Facebook and Personal Injury Law

Many of you are aware of such social networking sites such as ‘Facebook’ or ‘Myspace’ on the Internet. Such sites allow users to post information on the web about their personal life including pictures, blogs, messages and even updates on day-to-day activities. Although these sites may seem private and fun to you, they can have a damaging effect on your legal case.

Under the Rules of Civil Procedure, rule 30.06 states that “a party has a positive obligation to disclose every relevant document in a party’s possession…”

Until recently, defence lawyers in personal injury actions had to prove that there was relevant material on a social networking site to ask for the content of that network page; However, a recent decision handed down at the Ontario Superior Court of Justice in Leduc v. Roman 2009 CanLII 6838 has clarified the Court’s position.

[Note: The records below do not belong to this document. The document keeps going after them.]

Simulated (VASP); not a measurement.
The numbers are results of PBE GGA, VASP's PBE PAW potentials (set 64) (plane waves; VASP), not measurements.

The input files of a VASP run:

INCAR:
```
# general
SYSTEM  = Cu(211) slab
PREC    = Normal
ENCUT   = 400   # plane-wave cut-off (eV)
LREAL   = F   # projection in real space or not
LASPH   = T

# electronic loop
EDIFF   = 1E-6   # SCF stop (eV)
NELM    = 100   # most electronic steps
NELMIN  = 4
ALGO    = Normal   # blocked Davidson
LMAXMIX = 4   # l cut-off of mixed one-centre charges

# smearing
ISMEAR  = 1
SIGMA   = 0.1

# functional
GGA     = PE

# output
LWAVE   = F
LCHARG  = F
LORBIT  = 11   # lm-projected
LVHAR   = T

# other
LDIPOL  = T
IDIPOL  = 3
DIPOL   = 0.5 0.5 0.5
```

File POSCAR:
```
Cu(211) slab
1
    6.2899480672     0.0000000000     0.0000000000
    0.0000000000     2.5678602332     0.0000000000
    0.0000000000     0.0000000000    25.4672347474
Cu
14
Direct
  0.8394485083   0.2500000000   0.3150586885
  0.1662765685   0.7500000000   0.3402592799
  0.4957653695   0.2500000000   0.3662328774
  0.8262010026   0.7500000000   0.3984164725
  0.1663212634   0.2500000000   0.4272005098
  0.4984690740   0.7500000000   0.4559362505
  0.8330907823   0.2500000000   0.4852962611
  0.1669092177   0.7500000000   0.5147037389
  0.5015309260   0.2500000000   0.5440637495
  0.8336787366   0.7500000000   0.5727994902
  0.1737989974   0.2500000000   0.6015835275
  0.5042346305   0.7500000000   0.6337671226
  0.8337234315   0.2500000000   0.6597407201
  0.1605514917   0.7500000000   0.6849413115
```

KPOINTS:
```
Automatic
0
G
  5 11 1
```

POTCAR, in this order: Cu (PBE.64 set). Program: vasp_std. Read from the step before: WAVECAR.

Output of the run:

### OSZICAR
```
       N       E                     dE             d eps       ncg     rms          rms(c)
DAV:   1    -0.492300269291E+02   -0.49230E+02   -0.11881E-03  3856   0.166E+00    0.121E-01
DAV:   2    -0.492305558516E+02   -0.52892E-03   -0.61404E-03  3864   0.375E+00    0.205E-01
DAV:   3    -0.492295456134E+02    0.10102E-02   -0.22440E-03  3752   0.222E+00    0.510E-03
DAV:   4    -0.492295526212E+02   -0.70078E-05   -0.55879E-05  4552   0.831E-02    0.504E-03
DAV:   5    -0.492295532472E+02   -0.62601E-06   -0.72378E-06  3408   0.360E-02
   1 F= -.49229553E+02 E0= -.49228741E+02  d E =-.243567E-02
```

Justice Brown heard an appeal from Master Dash’s Order, stating the following: Material on ‘Facebook’ may be relevant to a personal injury action. Although information contained on the profile, may speak to the activities and health of the plaintiff before and after the alleged injuries, the evidence provided by defence counsel with respect to content of those pictures, was purely speculative and therefore not ordered.

Justice Brown reviewed Master Dash’s decision and quoted the “Terms of Use” posted by ‘Facebook’. It stated that the site “is a social utility that connects you with the people around you”. Justice Brown went on to state that “Although web-based social networking sites like ‘Facebook’ and ‘Myspace’ are recent phenomena, posted content constitutes data and information in electronic form as documents under the Rules of Civil Procedure.” Furthermore, it was decided that this electronic information was in possession and control of the plaintiff as he had the ability to post and remove information at his own will.

The Court found that a person who maintains a private profile is in no different position than someone with a public profile. Both parties would be obliged to produce all the information in the profile. Because ‘Facebook’ is a utility to share information with others, all information posted would not be considered privileged.

However, the one shining light that a plaintiff may take from this case, is that mere existence of a ‘Facebook’ profile does not entitle a party to gain access to everything on the site. Most evidence relating to the existence of evidence on these sites will be determined at Examinations for Discovery. However if defence counsel asks the plaintiff about their network profiles; the answers may conclude that there is enough evidence to produce the complete profile.

CONCLUSION

It is important that you are aware of the above noted decision given your case at hand. We would recommend that you do not publish material on the site while you are involved in a personal injury action and in fact delete or suspend your profile indefinitely until resolution. However it you insist on keeping a profile on one of these sites, be aware of what is posted by yourself and your friends as they may have damaging consequences to the outcome of your case.